HANAN ASHRAWI : Shimon Peres: The Peacemaker Who Wasn’t
Mr.
Peres once told me that engaging in peace talks is like being an
airplane pilot. The pilot’s mother wants him to fly low and slow, but
that’s a recipe for disaster. In order to make peace, you need to fly
high and fast, otherwise you will crash and fail. Unfortunately, Mr.
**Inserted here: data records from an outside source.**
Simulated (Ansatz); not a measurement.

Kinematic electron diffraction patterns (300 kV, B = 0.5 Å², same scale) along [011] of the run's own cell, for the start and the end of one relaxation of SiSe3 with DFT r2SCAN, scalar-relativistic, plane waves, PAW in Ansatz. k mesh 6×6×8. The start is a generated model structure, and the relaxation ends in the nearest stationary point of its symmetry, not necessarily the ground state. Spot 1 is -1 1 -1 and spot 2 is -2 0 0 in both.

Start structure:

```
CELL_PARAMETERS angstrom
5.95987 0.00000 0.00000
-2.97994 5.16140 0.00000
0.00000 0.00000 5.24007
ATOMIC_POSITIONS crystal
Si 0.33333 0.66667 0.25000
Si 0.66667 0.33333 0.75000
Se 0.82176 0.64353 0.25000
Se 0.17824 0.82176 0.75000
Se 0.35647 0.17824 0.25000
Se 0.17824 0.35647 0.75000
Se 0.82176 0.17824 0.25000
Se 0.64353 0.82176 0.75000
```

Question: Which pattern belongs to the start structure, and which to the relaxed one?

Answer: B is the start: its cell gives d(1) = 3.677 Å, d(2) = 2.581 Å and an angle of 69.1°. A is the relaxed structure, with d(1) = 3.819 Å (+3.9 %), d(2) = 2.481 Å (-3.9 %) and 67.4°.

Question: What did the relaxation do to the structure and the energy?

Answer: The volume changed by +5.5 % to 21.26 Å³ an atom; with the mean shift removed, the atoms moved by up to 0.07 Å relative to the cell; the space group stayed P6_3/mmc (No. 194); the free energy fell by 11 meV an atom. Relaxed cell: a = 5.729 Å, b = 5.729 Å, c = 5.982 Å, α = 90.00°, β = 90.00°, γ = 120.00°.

Peres did not take his own advice.
Continue reading the main story
Crucially,
Israel persisted in building settlements on occupied land that was
supposed to be part of a Palestinian state, and even expanded the
program. Under Mr. Peres’s tenure as foreign minister, defense minister
and prime minister during the early days of the Oslo process in the
1990s, Israel continued to create facts on the ground that undermined
the creation of a viable and contiguous Palestinian state alongside
Israel, which Palestinians believed was the aim of the peace process.
In
the case of Jerusalem, in 1993 Mr. Peres promised me and the
Palestinian politician Faisal Husseini that Israel would respect the
integrity of Palestinian institutions in occupied East Jerusalem and
allow them to remain open. He went so far as to send a letter to Norway’s foreign minister, Johan Holst, with his assurances. Yet when Israel shut down
the P.L.O.’s Jerusalem headquarters, the Orient House, and other major
Palestinian institutions in 2001, Mr. Peres, who was once again foreign
minister, this time under the hard-liner Ariel Sharon, did nothing.
As
the world turned its attention to other conflicts, thinking the Oslo
process would lead to peace, Palestinians saw Israel’s occupation become
more entrenched, rather than being dismantled. In addition to
accelerating settlement growth, under Mr. Peres’s direction, Israel
imposed new restrictions on Palestinians and their freedom of movement.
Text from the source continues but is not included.